Can you imagine the coach of a football team telling his players to prepare for a big game by staying up late, eating unhealthy food, and not doing any exercise? And yet this is exactly what a lot of students do to prepare for an exam!
Research has consistently shown that your brain doesn’t work as well when you don’t look after yourself. To study effectively - and to be at your best on exam day - you need to make sure you stay healthy.
Get enough sleep
It’s important that you get enough sleep, especially on the night before your exam. Lack of sleep impairs memory and thinking, so if you stay up late to study, you might find that you read more but remember less! Always allow yourself at least eight hours of sleep a night.
If you have difficulty falling asleep, there are several strategies that can help. Choose a regular bedtime and stick to it - set an alarm or reminder if necessary. Before you go to bed, avoid caffeine and take a break from study to give yourself time to relax. When you do go to bed make sure you turn your phone off and put it away, so you won’t be distracted.
Do some exercise
Do you often feel your attention drifting during a long study session? Taking regular exercise helps you stay alert and attentive throughout the day. It can also help you fall asleep at night! You don’t have to do anything too long or strenuous. A brisk 10-minute walk every hour or so is fine.
Try to spend time outdoors, particularly if you’ve been suffering from headaches or sore eyes. Going outside gives your eyes a break from peering at textbooks and screens, and your body a break from sitting at a desk. Sunlight and fresh air don’t hurt either!
Your brain needs food to work. Inadequate nutrition can leave you feeling exhausted and inattentive, while too much caffeine or sugar can make it hard to stay focused. For more effective study, try not using the energy drinks and the instant noodles, and have something healthy instead.

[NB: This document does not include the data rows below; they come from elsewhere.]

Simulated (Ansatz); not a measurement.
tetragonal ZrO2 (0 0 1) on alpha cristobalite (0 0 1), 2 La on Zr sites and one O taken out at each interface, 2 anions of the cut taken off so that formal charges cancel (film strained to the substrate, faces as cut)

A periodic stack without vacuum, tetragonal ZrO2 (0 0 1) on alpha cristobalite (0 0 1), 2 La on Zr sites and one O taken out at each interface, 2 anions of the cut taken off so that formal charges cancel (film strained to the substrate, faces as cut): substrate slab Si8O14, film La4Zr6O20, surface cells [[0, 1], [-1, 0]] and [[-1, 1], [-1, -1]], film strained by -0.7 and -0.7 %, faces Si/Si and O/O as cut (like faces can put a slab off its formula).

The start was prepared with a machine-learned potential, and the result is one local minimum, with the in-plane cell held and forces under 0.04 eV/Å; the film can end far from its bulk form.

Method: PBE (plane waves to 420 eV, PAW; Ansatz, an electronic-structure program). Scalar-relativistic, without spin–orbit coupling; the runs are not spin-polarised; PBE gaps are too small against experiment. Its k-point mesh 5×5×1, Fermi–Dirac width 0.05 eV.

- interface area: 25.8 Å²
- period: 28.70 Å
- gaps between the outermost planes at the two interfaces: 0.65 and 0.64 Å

Preparing healthy food doesn’t have to take a long time. A simple salad sandwich takes a couple of minutes, maximum. Fresh fruit makes a healthy snack and doesn’t need to be prepared at all (a tub of diced fruit is also acceptable). Puffed (not popped) corn or rice cakes are a healthier alternative to potato chips.
Avoid sugary snacks and drinks - they give you a brief high followed by a long crash. Alcohol should also be avoided. Being drunk or hungover does not help you study!
Staying healthy isn’t just good for your exam performance, but also your mood and your overall wellbeing. So have a happy and healthy exam period, and try to keep the good habits up through the break!